Day 4: Finished Pride and Prejudice! Loooved it.

Day 5: Spent the day at a cabin, so I didn't do much reading.


There was a creek really close, so Vanadium, Meitnerium and I spent a lot of our time wading in it.


This is where I slept with Carbon, Potassium, and Argon. Carbon and Potassium talk a lot!


Thought this tree was cool.


Cameras never seem to be able to get that cool effect of the sun through trees.


Having fun with the water. :)



Day 6: Got home this afternoon, but we're planning to go to a different cabin Saturday.

On the way home, I saw someone with a Jawa car thingy! So I took a picture of it.


Day 7: I packed for the second cabin, more prepared for cold and such this time. Anticipation rises.

Day 8: Hiked six miles with approximately 20 pounds on my back to get the cabin.

Now, I'm not much of a photographer, but it was so beautiful, and my camera was right there, so I used it.












We finally reached the cabin at about 6:30 pm. :)



Day 9: Forgot to read, but had a fabulous day up at the cabin!

We journeyed to a nearby trolley across the river and went across it just for the fun of it. :)




The river!


The trolley....


Daddy, Lanthanum, and Vanadium went across first.


The other side!



Mom wouldn't hold Argon... (Argon's the one on the right. I missed where she was clinging to Mom and so got her reaction to Mom rejecting her. The pink hat behind her is hers; it fell off.)



...So Dad carried her.


Dad playing with Argon while we waited for Lanthanum to get a picture. She had an old picture of her from when we'd visited before, and she had something cool planned with it, but she ended up not finding the spot.


There were some marbles in the mortar in the sort of wall thing around the fireplace outside.



Day 10: We left the cabin today, and finally got home at 11:13 pm.

It wasn't actually that dark, but the sky was bright and my camera had difficulty adjusting.








I apparently reached the van at 6:15 pm, because that's when this was taken.



Day 11: Read a little bit of the Book of Three (Chronicles of Prydain), but mostly just did some sewing.

Day 12: Once again, did more sewing than reading. Grandma came over to visit! She lives a state away.

Day 13: Spent most of the day preparing a letter thing for a good friend of mine. Also, went to the farmer's market in my epic trench coat.
To my dear cousin-brother: today's Juggling Day. I wish I had mentioned that in my letter, although it probably would have still been a day too late. Ah well, just know I thought of you. :)

Day 14: Went on a hike. Also, I think today's the first day that Internet withdrawal has set in. I was bored, and although I could think of things to do, I didn't do them.

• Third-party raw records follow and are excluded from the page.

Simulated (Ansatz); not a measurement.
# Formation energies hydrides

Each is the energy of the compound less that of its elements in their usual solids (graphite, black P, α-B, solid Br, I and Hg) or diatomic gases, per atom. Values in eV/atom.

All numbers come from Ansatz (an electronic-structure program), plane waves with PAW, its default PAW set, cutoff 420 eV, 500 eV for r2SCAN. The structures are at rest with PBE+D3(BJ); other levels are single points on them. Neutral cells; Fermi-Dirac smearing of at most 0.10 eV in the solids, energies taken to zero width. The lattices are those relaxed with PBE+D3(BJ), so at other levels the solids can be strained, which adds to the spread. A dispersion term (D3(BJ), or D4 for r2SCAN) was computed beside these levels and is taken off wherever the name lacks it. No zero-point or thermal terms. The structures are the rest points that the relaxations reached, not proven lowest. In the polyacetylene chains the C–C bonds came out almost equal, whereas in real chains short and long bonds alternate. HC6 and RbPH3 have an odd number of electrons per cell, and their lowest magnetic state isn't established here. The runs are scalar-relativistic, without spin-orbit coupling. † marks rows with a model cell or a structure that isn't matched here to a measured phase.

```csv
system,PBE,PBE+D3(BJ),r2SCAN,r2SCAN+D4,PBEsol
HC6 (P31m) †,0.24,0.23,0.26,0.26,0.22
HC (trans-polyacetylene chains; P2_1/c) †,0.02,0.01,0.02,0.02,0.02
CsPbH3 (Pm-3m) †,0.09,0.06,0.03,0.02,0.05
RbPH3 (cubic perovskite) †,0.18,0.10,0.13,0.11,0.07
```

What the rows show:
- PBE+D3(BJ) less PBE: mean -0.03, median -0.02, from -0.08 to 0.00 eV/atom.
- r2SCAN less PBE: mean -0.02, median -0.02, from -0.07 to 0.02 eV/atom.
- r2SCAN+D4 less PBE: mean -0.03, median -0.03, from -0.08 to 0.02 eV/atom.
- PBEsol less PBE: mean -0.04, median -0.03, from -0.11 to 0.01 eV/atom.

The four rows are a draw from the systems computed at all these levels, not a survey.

Day 15: My left ear plugged and won't unplug. I'm trying to resist the hopelessness that's sinking in.


Writing


June 15th, 2013

I guess I like writing because it's my way of escaping. I've always wanted to to sword fight, fly, use magic, ride a horse through unexplored lands, and other sorts of things without actually being in danger.
We don't have holodecks, so writing's the closest I can get. I suppose there are video games too, but there are few games that are what I like. Legend of Zelda's the closest, except maybe Fate. Or Wizard101. Or, I guess, Adventure Quest, although if it were me, I'd wear more.
What I really want is a Pick-A-Path in a really schweet world with unlimited options. I suppose everyone wants that, though. Holonovel! What I really want is a holonovel. But alas, no holodeck.
I think I could write a really good holonovel. I'd base it off the only Pick-A-Path I tried to write. See, I had it start with you waking up in the clearing of a forest, and there's this path real nearby, and there are a coupla dudes travellin' along it. Oh, and in the clearing, there's this rock with a weird symbol on it, buuut if you look closely at it, it becomes a letter. :)
Anyway, it wasn't thought through very well. But if it were a holonovel, all I'd have to do is program the world and then all the people. Sure, it'd be time consuming, but it would be absolutely worth it. It would probably be really popular, too! I think I'd rock as an authoress in the Star Trek 'verse.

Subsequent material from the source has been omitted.